Fast Sparse Regression with Guarantees but not the Bias

Wotao Yin
Professor
Department of Mathematics of UCLA


Abstract: We introduce a new sparse regression method that has a number of theoretical and computational properties but doesn't have the bias found in LASSO and other L1-like sparse regression methods. Known since Jianqing Fan and Runze Li'S publication in 2001, points on a LASSO path are biased.In order to avoid the bias, instead of the convex L1 energy used in LASSO, one must minimize a nonconvex energy and thus sacrifice the computational advantages of convex minimization. Our new method generates a regularization path by evolving an ordinary differential inclusion, which involves the subdifferential of the L1 energy. We show that there exists a point on the generated path that is the unbiased estimate of the true signal and whose entries have the signs consistent with those of the true signal. All of these are achieved without any debiasing post-processing. In fact, it works better than LASSO combined with debiasing. We also show how to efficiently compute our path both exactly and inexactly but much faster. The exact path can be computed in finitely many steps at a low cost per step. For problems with terabytes of data, we generate an approximate regularization path by so-alled Linearized Bregman iteration, which is fast and easy to parallelize while still holding the sign—consistency property but is slightly biased.This is joint work with Stanley Osher(UCLA), Feng Ruan(Stanford), Jiechao Xiong(PKU), Ming Yah(Michigan State), and Yuan Yao(PKU).

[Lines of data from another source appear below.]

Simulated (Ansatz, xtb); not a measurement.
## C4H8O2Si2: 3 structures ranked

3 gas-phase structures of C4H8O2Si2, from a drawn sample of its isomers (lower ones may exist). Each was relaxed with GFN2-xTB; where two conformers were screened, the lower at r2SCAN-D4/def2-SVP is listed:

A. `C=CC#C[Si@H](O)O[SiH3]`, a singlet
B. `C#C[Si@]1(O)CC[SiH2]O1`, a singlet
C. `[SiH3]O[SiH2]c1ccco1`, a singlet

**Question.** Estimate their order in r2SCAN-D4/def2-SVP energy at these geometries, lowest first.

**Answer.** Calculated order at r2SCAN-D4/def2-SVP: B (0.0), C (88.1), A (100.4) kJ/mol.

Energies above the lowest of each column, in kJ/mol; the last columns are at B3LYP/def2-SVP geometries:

Bio: Wotao Yin is a professor in the Department of Mathematics of UCLA. His research interests lie in computational optimization and its applications in image processing, machine learning, and other inverse problems. He received his B.S. in mathematics from Nanjing University in 2001, and then M.S. and Ph.D. in operations research from Columbia University in 2003 and 2006, respectively. During 2006-2013, he was with Rice University. He won NSF CAREER award in 2008 and alfred P.Sloan Research Fellowship in 2009. His recent work has been in optimization algorithms for large-scale and distributed signal processing and machine learning problems.